SAN ANTONIO — Feb. 3 is National Missing Persons Day and for the first time the organization Search and Support San Antonio hosted an event locally, to provide support, raise awareness and bring visibility to missing persons cases and unsolved crimes in and around the San Antonio region.
Almost two months later, the family of Khadija Derry is still awaiting justice.
"I don't feel like we've got any justice at all because no one has been charged for the murder," said Dejanique Derry, Khadija's older sister. "There are suspects who may potentially be ruled out, you know, but clearly someone knows something and maybe just not saying something."
On Dec. 6, Khadija Derry was shot twenty times while sitting in her car outside her family home.
"I can only imagine she was scared... She was...They just left her there lifeless," her sister said.
Nina Brooks is the founder and president of Search and Support San Antonio and works with families like Derry's.
"If everyone comes together with their skills, their resources, you know, and united, we help the families," she said. "It takes a village and everybody can do something."
Brooks claims these cases are happening more often.

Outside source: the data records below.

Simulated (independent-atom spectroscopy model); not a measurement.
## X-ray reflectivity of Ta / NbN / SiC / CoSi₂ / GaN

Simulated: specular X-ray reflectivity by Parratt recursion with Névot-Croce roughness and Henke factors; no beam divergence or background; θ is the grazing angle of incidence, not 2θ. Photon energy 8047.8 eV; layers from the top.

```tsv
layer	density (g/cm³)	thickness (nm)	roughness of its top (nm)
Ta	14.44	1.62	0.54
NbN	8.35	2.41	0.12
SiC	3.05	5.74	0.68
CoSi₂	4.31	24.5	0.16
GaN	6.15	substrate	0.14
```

"When we first started off our team, that was searching for Andreen McDonald and then another family requested our assistance and another family right? But it was like in the tens," she said. "Now it's just we lost track, to be honest. It's insane. The numbers are steadily going up."
Khadija's family wants people to know, that anyone can help.
"I just want justice," Dejanique Derry said. "And if everybody can just help us by sharing it, by posting our name, by wearing yellow, you know, we're not asking for any money, any donations or anything. "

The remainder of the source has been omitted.